Nothing brightens a slow day like telling Mastercard that your roommate can't come to the phone right now because she's in Yemen working for Halliburton. How said roommate and I kept a straight face while I went through a good long conversation detailing her job overseas I'll never know.

Here's something most of you don't know about me: I'm an award-winning opera singer.

It's true. In my sixth grade music class, we did a unit on opera, and, in small groups, we had to act out (if not sing) scenes from "Amahl and the Night Visitors." I sang my part, and, though there were no awards scheduled, the teacher actually gave me an award for my portrayal of "mother."

She told one of the other classes that I was the best mother she ever had.

It has been pointed out many times, and I agree with said pointing, that "retard" is really, really not a nice thing to call some one.

Hence, last night a new term was coined - "Repug." (pronounced REE-pug, emphasis on the first syllable). A repug is "one who is repugnant."

As in:

"You have mustard all over your face. You look like a total repug."

"My boss has been acting like a complete repug lately."

"Boy, how about that Dick Cheney? What a repug!"

So, for my "interview" today, I was to spend a day shadowing a senior employee to see what my job would be. It took me about five minutes to figure out that it was a pyramid scheme, but, by that time, I was on the road to Elk Grove Village, and had no choice but to spend 8 hours watching a slick jerk from whom I would NOT take a chocolate covered pretzel go door to door to give me an incredible offer.

Tomorrow, I will go back to the office. I spent a whole day, and, the way I see it, they owe me money. Also, I'd like to blackmail them. And I have the stuff with which to do it.

The message to slick jerks with Flock of Seagulls Comb-Overs is clear: don't waste my time.

So I called up the office of the company that insisted it was not a pyramid scheme.

The manager and I had a little conversation. I said I should be paid for the training I went through yesterday, he brought up that I had signed a contract stating I was only an unpaid observer. I brought up reasons that the contract was invalid, and how they had made it invalid, and then brought up the Better Business Bureau and the Fair Labor Act of 1957 (it really pays to know about that one).

So we had a little battle. I mentioned that I was a writer who named names. And haircuts. He said I was threatening him, I said I was just asking for profit-sharing (which is what they call how they pay their salesmen). I also said that if you want to get into "what this is like," I can say that what they did yesterday wasn't that far removed from locking me in a trunk and trying to get me to join a cult.

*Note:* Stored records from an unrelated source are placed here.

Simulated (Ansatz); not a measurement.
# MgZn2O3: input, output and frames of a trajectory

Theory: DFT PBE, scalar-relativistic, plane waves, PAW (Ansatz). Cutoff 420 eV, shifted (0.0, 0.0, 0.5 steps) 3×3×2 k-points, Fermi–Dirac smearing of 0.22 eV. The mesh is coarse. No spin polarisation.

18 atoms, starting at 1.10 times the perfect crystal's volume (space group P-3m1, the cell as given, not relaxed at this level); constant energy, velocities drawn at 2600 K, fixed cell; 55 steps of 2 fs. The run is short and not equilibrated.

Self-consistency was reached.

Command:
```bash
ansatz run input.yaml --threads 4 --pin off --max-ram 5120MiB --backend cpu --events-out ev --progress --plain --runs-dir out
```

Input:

Anyway, I'm getting paid for yesterday.

One thought on being fired from retail work:

I may have drawn her name, but if my boss thinks for one minute that I'm still going to be her "Secret Santa," she's got another thing coming.

At my current job (as a merchandiser for Mattel), I spend a lot of time prowling the back of K-Mart (an disorganized mess - you could have an Indiana Jones movie in there), Wal-Mart (same mess, more crap; one could die back there of any number of causes and they'd have your clothes on the clearance rack the next day), and Target (well organized, spacious, and altogether a very nice setup, as these things go).

Words of wisdom from my boss:

"Every now then, you hear a really good fight in the back of a K-mart."

I wish this job lasted til after Xmas.

I remember one day in pre-school when some kid's mom had milk and cookies with us. The cookies that day were large care bears, decorated as such with about five pounds of frosting. We went around the table and told which Care Bear we were eating.

"I have Cheer Bear," someone said.

"I have Tender Heart," I said, happy to get the bear that I actually owned in plush form.

Then came the bombshell:

"I have Halloween Bear," said the kid's mother.

"There's no Halloween Bear!" we all retorted.

"Oh," she said, "They probably have Halloween Bear, and Christmas Bear, and Easter Bear..."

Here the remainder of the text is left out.